From: Jet Propulsion Laboratory
Posted: Saturday, July 7, 2012
The most recent spacecraft tracking and telemetry data were collected on July 2 by the Deep Space Network's 34 meter Station 55 at Madrid, Spain. Aside from the Cassini Plasma Spectrometer, which is off, and the Ultrastable Oscillator (see the Jan. 5, 2012 Significant Events), the Cassini spacecraft is in an excellent state of health with all its subsystems functioning normally. Information on the present position and speed of the Cassini spacecraft may be found on the "Present Position" page at: http://saturn.jpl.nasa.gov/mission/presentposition/
Now that Cassini's orbit is inclined 21 degrees out of Saturn's equatorial plane, many different observations of the splendid ring system have been taking center stage. Thursday's Radio Science ring occultation experiment, in which the Deep Space Network (DSN) itself comprised part of the science instrumentation, was not the least of them. Leading up to Thursday, the DSN participated in three Operations Readiness Tests to help ensure the successful Radio Science data capture.
Wednesday, June 27 (DOY 179)
The Imaging Science Subsystem (ISS), Composite Infrared Spectrometer (CIRS), and Visible and Infrared Mapping Spectrometer (VIMS) completed a 15 hour Titan observation as part of the Long Range Monitoring Campaign.

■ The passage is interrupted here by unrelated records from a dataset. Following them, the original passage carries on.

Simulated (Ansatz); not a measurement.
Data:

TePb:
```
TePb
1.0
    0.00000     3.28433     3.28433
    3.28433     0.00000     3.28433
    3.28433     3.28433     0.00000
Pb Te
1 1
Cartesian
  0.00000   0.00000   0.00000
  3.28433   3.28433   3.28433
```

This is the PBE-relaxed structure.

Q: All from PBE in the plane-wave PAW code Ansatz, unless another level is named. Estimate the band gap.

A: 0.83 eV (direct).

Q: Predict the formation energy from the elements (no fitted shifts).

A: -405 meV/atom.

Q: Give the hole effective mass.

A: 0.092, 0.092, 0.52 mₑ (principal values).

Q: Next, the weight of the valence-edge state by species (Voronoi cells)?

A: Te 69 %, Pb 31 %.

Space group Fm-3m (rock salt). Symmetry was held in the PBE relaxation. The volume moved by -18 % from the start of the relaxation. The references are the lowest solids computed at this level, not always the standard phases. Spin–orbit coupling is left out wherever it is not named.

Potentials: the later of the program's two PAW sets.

The ISS narrow-angle camera pointed to the F ring ansa and took 45 images while ring material passed through the field of view. The images will be used to make a movie of the narrow ring to monitor its time variable structure. Resolution was roughly twice as good as typical F ring observations. A previous F ring movie may be seen here: http://saturn.jpl.nasa.gov/video/videodetails/?videoID=241
Thursday, June 28 (DOY 180)
ISS observed the ansa of Saturn's innermost ring, the D ring, for the full orbital period of its particles -- about 5 hours. One goal was to monitor corrugations in the outer part of this ring. These corrugations, which arose after a disturbance in 1983, are discussed at more length here: http://saturn.jpl.nasa.gov/photos/imagedetails/index.cfm?imageId=3664 Another goal of this moderately high phase observation was to see patterns generated by resonances with Saturn's magnetic field.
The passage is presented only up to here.